Christopher Columbus Statue
The Christopher Columbus statue was acquired by The Friends of the Christopher Columbus Committee. It was installed in the park on October 21, 1979. The park was also renamed from Waterfront Park to Christopher Columbus Waterfront Park on that day. It received support from several Italian-American interest groups.
About the Artwork
The statue was purchased from Benedetti Bonnati, a marble supplier in Italy. It was carved by a group of sculptors in Carrara, Italy. The statue sat atop a granite pedestal that honors donors and the Italian-American families in the North End at the time. The pedestal was made by Andrew J. Mazzola Monumental Works in Norwood. This artwork did not go through the Boston Art Commission's standard accessioning process.

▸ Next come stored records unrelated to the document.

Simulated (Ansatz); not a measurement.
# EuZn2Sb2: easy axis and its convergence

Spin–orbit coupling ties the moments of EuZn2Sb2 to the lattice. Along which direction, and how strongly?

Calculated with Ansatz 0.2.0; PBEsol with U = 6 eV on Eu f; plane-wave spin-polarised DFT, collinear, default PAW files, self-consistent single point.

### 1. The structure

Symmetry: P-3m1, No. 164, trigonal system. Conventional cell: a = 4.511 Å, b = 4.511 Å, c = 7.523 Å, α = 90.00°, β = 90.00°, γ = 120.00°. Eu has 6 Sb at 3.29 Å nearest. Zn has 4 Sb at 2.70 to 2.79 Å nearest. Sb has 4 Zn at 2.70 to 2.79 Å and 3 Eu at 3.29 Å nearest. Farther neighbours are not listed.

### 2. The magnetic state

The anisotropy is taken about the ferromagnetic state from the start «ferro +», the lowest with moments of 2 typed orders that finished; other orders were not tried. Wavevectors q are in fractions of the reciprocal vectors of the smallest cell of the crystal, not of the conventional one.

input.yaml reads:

Individuals have vandalized the waterfront park monument at least five times since 2004. The most recent act of vandalism was on June 9, 2020. On that day, the statue’s head was forcibly detached and damaged. The City removed the statue on June 11 and placed it in storage.
Examining the Artwork
The Christopher Columbus statue was one of six pieces named in the City-commissioned report "An Opportunity for Change." The report called for:
- potential removal of the piece
- greater contextualization of the piece, and
- incorporating untold histories.
The Boston Art Commission has received comments of concern about the ongoing vandalism and a desire to see it returned from storage. There are also concerns that this statue glorifies racism and justifies the ongoing abuse of Indigenous peoples.
The commission recently carried out an extensive assessment of "Emancipation Group". During that process, the commission recognized the value of taking time to conduct a thorough review of pieces in the City’s collection. The commission votes on individual artworks. But, this process is part of a larger effort to look at the inequities that exist in the entire collection.
At its August 2020 meeting, the Boston Art Commission:
- heard public testimony regarding the possible review and study of the Christopher Columbus statue, and
- voted to start a process to study its future.
The vote called for engaging the public in a robust way, with an appropriate review process.
The commission received two conservation reports for the Christopher Columbus statue. According to both reports, conservators could attempt to restore the head and neck area of the statue to its original appearance. But, the repairs would be visible. The structural integrity of the artwork cannot change to prevent future damage.
During the August meeting, the commission heard testimony from 13 people. The testimonies included requests for more time for individuals to give testimony. The commission has received more than 100 pieces of written testimony on the statue. The commission took more testimony at its October meeting. It also held a special meeting on Indigenous public art and cultural spaces in Boston.
The Knights of Columbus sent a letter to the City offering to incorporate the statue into their new development. The statue will live permanently in their development at 41 Margin Street.
The City is exploring options for new artwork at the park in collaboration with the community.